Startup culture is all about disruption. It’s perfectly normal for one person to work two or even three jobs within a year, bouncing from one organization to another in the hope of finding the right fit. It is hard when the time comes to cut ties with a longtime employee.
When an employee finds that fit, though, the bonds they form with their coworkers and leaders become as strong as those of a family. Teams lift one another up in the bad times and celebrate together in the good, all in pursuit of a shared vision.
Unfortunately, sometimes even the best partnerships break down. A longtime employee begins to disagree with the direction of the company, and a few small disagreements turn into irreconcilable differences. Whether it’s a day-one employee or a co-founder, sometimes even the longest tenured employees need a change of scenery.
What it’s like to fire an old friend
I recently had to let go of a longtime employee because of a disagreement like this. We had worked well together for years, but recently, we had begun to see the future of the business in different ways.
While there are many valid ways to grow a business, no company can grow if the people within it don’t agree on the path to take. This employee and I disagreed on when to pursue financial growth, employee skill growth or opportunity growth. The projects he felt most passionately about, while they had great potential, did not align with what our business needed to accomplish to achieve the growth I envisioned for us.
We had one conversation about this issue. A few months later, we had another. Both of us realized that our minds were made up. Because the issues were central to the future of our company, I made the decision to let my longtime employee go to pursue opportunities that better aligned with his personal passions.
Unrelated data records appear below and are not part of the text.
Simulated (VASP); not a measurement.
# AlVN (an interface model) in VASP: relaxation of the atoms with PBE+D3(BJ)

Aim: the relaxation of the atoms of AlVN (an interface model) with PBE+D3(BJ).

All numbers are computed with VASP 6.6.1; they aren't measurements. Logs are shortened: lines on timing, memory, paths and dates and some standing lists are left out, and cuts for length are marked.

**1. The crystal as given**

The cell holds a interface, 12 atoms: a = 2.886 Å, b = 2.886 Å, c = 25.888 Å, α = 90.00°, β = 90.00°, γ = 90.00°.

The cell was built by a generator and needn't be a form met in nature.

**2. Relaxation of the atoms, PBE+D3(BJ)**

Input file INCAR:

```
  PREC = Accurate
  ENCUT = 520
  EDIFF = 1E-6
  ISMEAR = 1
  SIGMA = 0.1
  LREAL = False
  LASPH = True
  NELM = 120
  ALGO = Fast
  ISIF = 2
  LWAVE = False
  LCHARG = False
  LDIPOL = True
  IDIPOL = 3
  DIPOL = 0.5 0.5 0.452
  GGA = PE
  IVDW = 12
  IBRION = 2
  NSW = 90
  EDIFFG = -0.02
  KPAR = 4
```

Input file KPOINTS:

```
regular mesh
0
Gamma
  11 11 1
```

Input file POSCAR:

It wasn’t easy, but if the situation were to arise again, I would make the same decision. A company cannot push forward if the people running it do not agree about which direction is correct. I am grateful for the progress we made together, though, and believe that both of us will benefit from the separation.
Use this process to determine whether a longtime employee would be better off somewhere else:
1. Look for signs of vision mismatch
Some longtime employees stick around despite mismatched visions, but most of them continue to work for the company because they believe in what it’s doing. When they begin to show signs of deeper disagreements, step in quickly to determine if the disconnect is temporary or more serious.
Has the employee begun to delay projects or submit work below his or her normal standard? Does the employee disagree more frequently with leadership or repeatedly address the same concerns? Employees and their companies need to agree on what’s worth doing before they can agree on anything else.
2. Have an honest conversation
If the employee appears to be legitimately unhappy with the situation, don’t put off the inevitable. Schedule a meeting as soon as possible to discuss the issue. Maybe the employee is just having a bad month or two and taking it out on work. Whatever the reason, the only way to discover the truth is to ask directly.
Start the conversation by communicating the observations from the previous step, then sit back and listen. Encourage honesty -- some conflict-averse employees would rather suffer through vision disagreements, but it’s better to rip off the bandage early. If the issue involves something other than the company’s direction, handle that issue on its own. If the problem lies with vision, though, dig deeper.
Is the issue with a specific part of the vision, or has the whole thing become irreconcilable? Did a single decision set off this change, or has a series of events led to this moment? Does the employee have a point that the company should address, or is the company committed to this vision regardless of the criticism? The answers to these questions determine what kind of action the disagreement merits.
3. Consider alternatives
Depending on the severity of the disagreement, both sides might be happy with a solution less serious than termination. Perhaps the employee could work in a different role, or the projects that started the problem could move to another department.
Don’t put extra work on other people just to keep one longtime employee. That’s not fair to anyone. Instead, look for a solution where the employee can continue to be productive without coming into conflict with the mindset that started the disagreement. If no such solution exists and the employee is not willing to budge, move to the final step.
4. Make the call that’s best for the company
As a longtime employee, this person is probably a trusted friend and capable worker. However, if he or she has developed an irreconcilable disagreement with the company’s vision, both sides would be happier if the employee were to find somewhere else to work.
Hard though it may be, remember that the needs of the company come first. Retaining an employee who does not want to help the company achieve its current goal is bad for everyone. The employee might not want to lose the job, but in the face of long-term dissent -- and with the potential for that dissent to spread -- do the right thing for everyone and fire the employee with dignity.
No one wants to go through this process. I know I didn’t. Unpleasant as it was, though, it was the right call for my company’s future (and for the employee’s future, too). If this situation sounds familiar, follow these steps to determine whether a longtime employee is no longer the right fit for the organization.